Her insights highlight her focus on maintaining balance amid prevailing uncertainties in both equity and bond markets. With that reminder put forward, we’re here with a list of the 7 best American stocks to buy and hold in 2024 to help you stay ahead of the upcoming market dynamics.

Methodology

To find the best American stocks, we used Insider Monkey’s proprietary database to find US stocks that were the most popular among elite hedge funds. The stocks are ranked in ascending order of the number of hedge funds that have stakes in them, as of Q2 2024. The hedge fund data was sourced from Insider Monkey’s database which tracks the moves of over 900 elite money managers.

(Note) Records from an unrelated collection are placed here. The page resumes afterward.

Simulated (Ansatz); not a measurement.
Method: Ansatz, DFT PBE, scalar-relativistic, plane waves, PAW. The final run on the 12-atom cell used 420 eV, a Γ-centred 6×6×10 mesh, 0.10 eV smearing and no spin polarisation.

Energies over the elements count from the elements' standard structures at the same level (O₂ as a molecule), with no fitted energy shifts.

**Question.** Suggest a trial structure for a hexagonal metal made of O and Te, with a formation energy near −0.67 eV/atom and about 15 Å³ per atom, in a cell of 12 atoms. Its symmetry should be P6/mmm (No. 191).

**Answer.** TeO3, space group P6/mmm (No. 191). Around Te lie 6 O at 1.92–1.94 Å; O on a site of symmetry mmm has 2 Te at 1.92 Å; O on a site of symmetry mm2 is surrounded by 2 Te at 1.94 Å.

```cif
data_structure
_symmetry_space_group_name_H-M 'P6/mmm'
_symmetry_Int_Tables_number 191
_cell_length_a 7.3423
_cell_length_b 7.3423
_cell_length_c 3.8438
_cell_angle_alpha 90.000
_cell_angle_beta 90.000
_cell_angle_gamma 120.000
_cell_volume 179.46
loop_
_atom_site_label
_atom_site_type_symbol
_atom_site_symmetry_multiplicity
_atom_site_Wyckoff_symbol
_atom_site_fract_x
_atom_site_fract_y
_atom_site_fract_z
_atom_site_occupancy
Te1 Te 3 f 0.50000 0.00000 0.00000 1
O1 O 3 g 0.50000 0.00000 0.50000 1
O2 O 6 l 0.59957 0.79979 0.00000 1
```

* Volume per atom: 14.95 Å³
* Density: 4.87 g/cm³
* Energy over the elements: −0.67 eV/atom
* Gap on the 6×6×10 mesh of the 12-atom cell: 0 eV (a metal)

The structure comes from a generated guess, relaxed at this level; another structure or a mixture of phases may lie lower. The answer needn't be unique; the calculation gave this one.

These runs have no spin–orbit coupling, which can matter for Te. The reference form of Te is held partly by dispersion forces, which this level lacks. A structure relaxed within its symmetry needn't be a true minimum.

Why are we interested in the stocks that hedge funds pile into? The reason is simple: our research has shown that we can outperform the market by imitating the top stock picks of the best hedge funds. Our quarterly newsletter’s strategy selects 14 small-cap and large-cap stocks every quarter and has returned 275% since May 2014, beating its benchmark by 150 percentage points (see more details here).

7 Best American Stocks To Buy and Hold in 2024

7. Visa Inc. (NYSE:V)

Number of Hedge Fund Holders: 163

Visa Inc. (NYSE:V) is a global payments technology company that provides a range of payment solutions, operating a global payments network that connects businesses, consumers, financial institutions, and governments. Its products and services include credit cards, debit cards, prepaid cards, mobile payments, and electronic payments. It facilitates billions of transactions worldwide every day and is committed to providing secure, reliable, and efficient payment solutions.

The company’s global reach extends to over 200 countries with 4.5 billion cards in circulation. Recent expansions include Peru’s Yape super app and Vietnam’s digital wallets, adding millions of users. FQ3 2024 revenue reached $8.9 billion, a 9.57% year-over-year improvement, with global payments volume growing 7% (5% in the US). Its acquisition of Featurespace enhances fraud detection and risk-scoring capabilities. The company’s new Visa Commercial Solutions Hub aims to disrupt the $145 trillion commercial payments market by offering a unified platform for businesses and financial institutions.

Its VTAP platform, launched in October, enables banks to issue tokenized fiat currencies on blockchain networks, aimed to bridge the gap between traditional finance and blockchain technology. Visa Inc.’s (NYSE:V) acquisition of Featurespace, an AI-focused fraud detection firm, further strengthens its position as a secure and reliable payment provider. On October 16, it partnered with Analytics Partners to help retailers optimize their marketing budgets using AI-driven insights, aiming to improve retailers’ return on advertising spending through data-driven solutions.

Visa Inc.’s (NYSE:V) strong position in the global payments market, combined with its impressive financial performance and growth potential, makes it a compelling investment opportunity. The company’s resilience, high-profit margins, and expansion into emerging markets position it for continued success.

Aoris International Fund stated the following regarding Visa Inc. (NYSE:V) in its Q2 2024 investor letter:

“Visa Inc. (NYSE:V) operates the world’s largest payments network, which facilitates the movement of money between merchants, financial institutions, consumers, businesses, and governments.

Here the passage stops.